INTERTWinE project presented at collaboration workshop in Japan

23 January 2018

Last month I attended a collaboration workshop in Japan between the Centre for Computational Sciences (CCS) at the University of Tsukuba and EPCC. I was talking about the INTERTWinE project, which addresses the problem of programming-model design and implementation for the Exascale, and specifically our work on the specification and implementation of a resource manager and directory/cache.

The resource manager enables different runtimes to work together and share resources in a fair way. For instance a code might wish to take advantage of multiple programming technologies (either explicitly combining these technologies in the user’s code or by implicitly calling via a library which then makes certain assumptions.) The danger is that resources can become over subscribed, for example too many threads, and this results in a performance loss. The resource manager therefore marshals these at a high level and, not only statically distributes resources but also supports them being manipulated dynamically, such as runtimes lending out resources to other processes when they are idle.

The directory/cache is designed to support transparent (to the programmer) execution of tasks over distributed memory machines. Traditionally task-based models have been limited to a single memory space but this is really more of an implementation challenge in the runtime rather than any specific limitation of the paradigm. Efficiently moving data between nodes is the critical challenge here and our directory tracks what data is physically allocated to what memory space to then support reading and writing either locally or remotely. The cache is for optimisation;  the idea being that a specific piece of data might be used frequently so ideally we will just issue communications once to retrieve it and maintain a local store for as long as possible. As I say, this is entirely transparent to the programmer as it is intended that the directory/cache will be integrated with the runtime. Our reference implementation also contains numerous transport mechanisms which means that GPI-2, MPI RMA and BeeGFS can be swapped in and out trivially as the technology for physically moving the data around.

It was really interesting to hear about the projects that staff at CCS are currently engaged in: from optimising FFTs to modelling the pollution in cities there is a real variety of research being conducted in Tsukuba. We have potential overlaps in detail and this idea of recasting problems in the task-based paradigm, without the traditional limitations of a single address space, is attractive.

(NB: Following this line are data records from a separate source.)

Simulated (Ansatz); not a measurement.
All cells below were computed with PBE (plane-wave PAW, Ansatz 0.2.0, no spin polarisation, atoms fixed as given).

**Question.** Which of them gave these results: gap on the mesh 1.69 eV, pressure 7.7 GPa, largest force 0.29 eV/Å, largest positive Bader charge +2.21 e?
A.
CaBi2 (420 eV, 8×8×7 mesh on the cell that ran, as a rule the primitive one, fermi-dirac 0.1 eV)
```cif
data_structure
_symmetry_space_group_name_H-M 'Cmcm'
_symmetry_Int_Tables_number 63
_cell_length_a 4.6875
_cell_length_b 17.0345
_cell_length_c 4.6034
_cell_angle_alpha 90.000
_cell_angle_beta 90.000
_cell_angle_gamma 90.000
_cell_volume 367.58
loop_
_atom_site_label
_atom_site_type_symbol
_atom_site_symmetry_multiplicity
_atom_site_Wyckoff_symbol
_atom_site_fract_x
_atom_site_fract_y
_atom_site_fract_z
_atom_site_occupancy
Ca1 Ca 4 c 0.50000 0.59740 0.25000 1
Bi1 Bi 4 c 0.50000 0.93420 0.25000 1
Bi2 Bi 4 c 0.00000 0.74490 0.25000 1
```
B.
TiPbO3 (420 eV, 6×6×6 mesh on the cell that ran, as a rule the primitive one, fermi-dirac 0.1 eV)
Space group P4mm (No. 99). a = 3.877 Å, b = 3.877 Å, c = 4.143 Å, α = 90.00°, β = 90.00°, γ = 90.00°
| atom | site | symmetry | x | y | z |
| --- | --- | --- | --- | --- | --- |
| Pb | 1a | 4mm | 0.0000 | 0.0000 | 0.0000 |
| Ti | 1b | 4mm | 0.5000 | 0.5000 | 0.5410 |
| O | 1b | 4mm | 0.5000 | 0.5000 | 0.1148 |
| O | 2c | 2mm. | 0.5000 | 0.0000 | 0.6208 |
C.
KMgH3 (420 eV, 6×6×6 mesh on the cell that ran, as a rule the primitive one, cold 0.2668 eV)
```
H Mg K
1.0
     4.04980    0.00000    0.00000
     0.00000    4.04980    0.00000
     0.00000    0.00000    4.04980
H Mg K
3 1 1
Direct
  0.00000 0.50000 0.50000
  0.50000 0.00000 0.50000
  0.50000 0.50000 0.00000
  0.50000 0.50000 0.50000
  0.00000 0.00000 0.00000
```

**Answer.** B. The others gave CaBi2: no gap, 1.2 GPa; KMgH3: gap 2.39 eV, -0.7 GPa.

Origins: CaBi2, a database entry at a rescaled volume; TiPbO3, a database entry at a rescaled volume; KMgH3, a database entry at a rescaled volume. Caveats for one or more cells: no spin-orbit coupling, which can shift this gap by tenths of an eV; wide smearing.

For my own part I am motivated by our work done by an in-situ data analytics code (presented at CUG 2017.) Whilst we built this data analytics on-top of a bespoke active messaging layer, fundamentally we were after the benefits of a task-based model but looking to run these tasks in a distributed memory environment. I have realised that the developments done in INTERTWinE, and specifically the technologies of WP4, mean that it should now be possible for this active messaging layer to be replaced with a task-based model (such as OmpSs.) This will result in a number of advantages – from being able to rely on a more mature technology to potential performance and scalability improvements.

We concluded the workshop by discussing next steps and how we might concretely work together on research projects to push forward the state of the art in HPC and HPDA. The next collaboration workshop between the two organisations will take place in December 2018, where we will be able to highlight some of the fruits of this collaboration.